News and Updates

Hurricane Deployments Showcase Duty, Commitment and Pride

Thursday, September 01, 2011

September 1: It has been a long time since New Yorker’s have dealt with the aftermath of a natural disaster of the magnitude Tropical Storm Irene. And, while meteorologists may grade Hurricanes and based wind speed, what we experienced on Saturday and Sunday and tore across South Eastern New York left no doubt we were dealing with was an extraordinary storm. Equally extraordinary was the response to duty and community.

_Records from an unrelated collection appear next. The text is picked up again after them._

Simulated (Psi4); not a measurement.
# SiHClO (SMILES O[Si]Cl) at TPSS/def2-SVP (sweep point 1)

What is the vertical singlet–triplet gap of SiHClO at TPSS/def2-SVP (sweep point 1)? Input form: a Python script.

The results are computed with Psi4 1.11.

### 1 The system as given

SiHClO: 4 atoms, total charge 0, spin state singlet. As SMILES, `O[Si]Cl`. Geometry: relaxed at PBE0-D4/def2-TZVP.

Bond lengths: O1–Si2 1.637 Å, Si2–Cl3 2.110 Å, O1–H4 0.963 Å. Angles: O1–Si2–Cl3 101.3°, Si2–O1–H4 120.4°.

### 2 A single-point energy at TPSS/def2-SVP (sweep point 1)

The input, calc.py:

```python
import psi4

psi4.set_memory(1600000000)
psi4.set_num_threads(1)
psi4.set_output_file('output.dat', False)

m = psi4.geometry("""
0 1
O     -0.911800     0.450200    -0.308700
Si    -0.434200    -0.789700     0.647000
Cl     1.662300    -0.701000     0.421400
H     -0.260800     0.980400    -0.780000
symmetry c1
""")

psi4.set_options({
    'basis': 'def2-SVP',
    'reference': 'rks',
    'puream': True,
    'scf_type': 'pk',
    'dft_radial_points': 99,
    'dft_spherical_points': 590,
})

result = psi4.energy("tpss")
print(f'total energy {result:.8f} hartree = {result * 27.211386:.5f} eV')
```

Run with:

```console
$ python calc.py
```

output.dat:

Forty-one sworn officers form 13 different University Police locals were deployed to serve alongside the National Guard’s 69th Infantry in New York City. Their mission to ensure safety of New Yorkers affected by the storm, and more specifically to accompany EMTs and assessment teams to areas of severe flooding in Manhattan and Brooklyn. Included in the detail were officers from: University at Albany, Binghamton and Buffalo; SUNY Colleges at Alfred, Brockport, Buffalo, Cortland, Oneonta, Oswego, and Potsdam; and SUNY Colleges of Environmental Science and Forestry; and Institute of Technology. Forest Rangers were assigned to assist with road closures, radio tower failures, state land assessments and equipment relays for other agencies. DEC boats and airboats were deployed for flooding assessment and rescue in localities throughout the affected areas. Of particular note were rescue on August 27 of 50 campers in four separate locations in the backcountry of the Five Ponds Wilderness (St. Lawrence County) area. In another incident, two Rangers hiked a 20 mile loop overnight to establish contact with the campers and escort the groups to safety. Rangers in kayaks rescued three people on the Sacandaga River (Fulton County), who were ejected from their canoe in swift water and became stranded and unable to make it to shore. Park Police personnel were involved across Long Island, in the Hudson Valley and in New York City as the massive storm made landfall and devastated communities across eastern New York State. Among the details addressed by Park police were rescue and recovery operations; coastal and highway patrol; and potential regional evacuations. Environmental Conservation Police Officers worked through the storm in a various regions and circumstances, including postings at Emergency Management Command centers and conducting water rescues of residents trapped in their homes or vehicles. The members of the PBANYS have risen to the occasion to serve our citizens with the utmost professionalism and concern. We are proud of all of you.